In 1963, The Beatles were still trying to figure out what they wanted to be. They had spent most of the early ‘60s playing the clubs across Liverpool, and their debut Please Please Me was a way of capturing their live sound. When it came time to deliver the next album though, the band did have a few clunkers left over from the original session.
The original vision for With the Beatles was to give the public more of what they wanted, taking the rock and roll stompers of the first record and balancing them out with the love songs that they were getting better at. Although fans got to hear a different side of the band on this record, John Lennon was never that pleased with the song ‘Hold Me Tight’.
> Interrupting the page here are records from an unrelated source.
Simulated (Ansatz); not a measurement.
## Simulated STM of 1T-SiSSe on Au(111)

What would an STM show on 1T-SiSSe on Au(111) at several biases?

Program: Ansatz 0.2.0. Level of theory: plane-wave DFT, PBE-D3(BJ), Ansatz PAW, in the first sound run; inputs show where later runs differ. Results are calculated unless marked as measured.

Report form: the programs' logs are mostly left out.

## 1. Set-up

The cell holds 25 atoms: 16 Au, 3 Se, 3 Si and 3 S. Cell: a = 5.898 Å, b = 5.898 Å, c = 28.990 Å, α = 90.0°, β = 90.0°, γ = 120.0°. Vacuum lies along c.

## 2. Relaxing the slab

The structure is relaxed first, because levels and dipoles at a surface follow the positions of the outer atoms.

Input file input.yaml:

Though the song was a straight-ahead rock and roll love track, it was actually a leftover from their famous marathon session to record Please Please Me. Since it wasn’t good enough to be on the first album, Lennon didn’t have much to say about the song after the fact, saying: “That was Paul’s. Maybe I stuck some bits in there – I don’t remember. It was a pretty poor song and I was never really interested in it either way.”
McCartney was never that fond of the song either, not remembering much about the recording process. Since this was the early Beatles though, the focus was never to write the next ‘Strawberry Fields Forever‘. When discussing the early years, McCartney made it clear that every song was just trying to capitalise on having a nice single. He said: “When we first started it was all singles and we were always trying to write singles, That’s why you get lots of these two minute 30 second songs; they all came out the same length. ‘Hold Me Tight’ was a failed attempt at a single which then became an acceptable album filler.”
There were even a handful of great songs that Lennon suggested were filler though, thinking that the song ‘Yes It Is’ was him trying to redo the song ‘This Boy’ and failing by comparison. Then again, this was only the beginning of the Beatles’ magic.
With each passing month, the band progressed by leaps and bounds. Never content to stay in one genre of music, every one of their songs had to have something different, whether that be new instruments or some weird structure that they hadn’t heard before.
Even when they were making classics, Lennon still had the same animosity towards his own work. Years after working with them, producer George Martin had mentioned that Lennon had a desire to redo every single Beatles song because he thought the production values were terrible, being most aggrieved at how poor ‘Strawberry Fields Forever’ came out.
Though artists can sometimes be the harshest critics of their own work, it’s hard to compete with some of the greatest recordings ever made. It’s tough not to realise the vision in your head, but the music world is all the more fortunate that the Beatles had such high standards for themselves.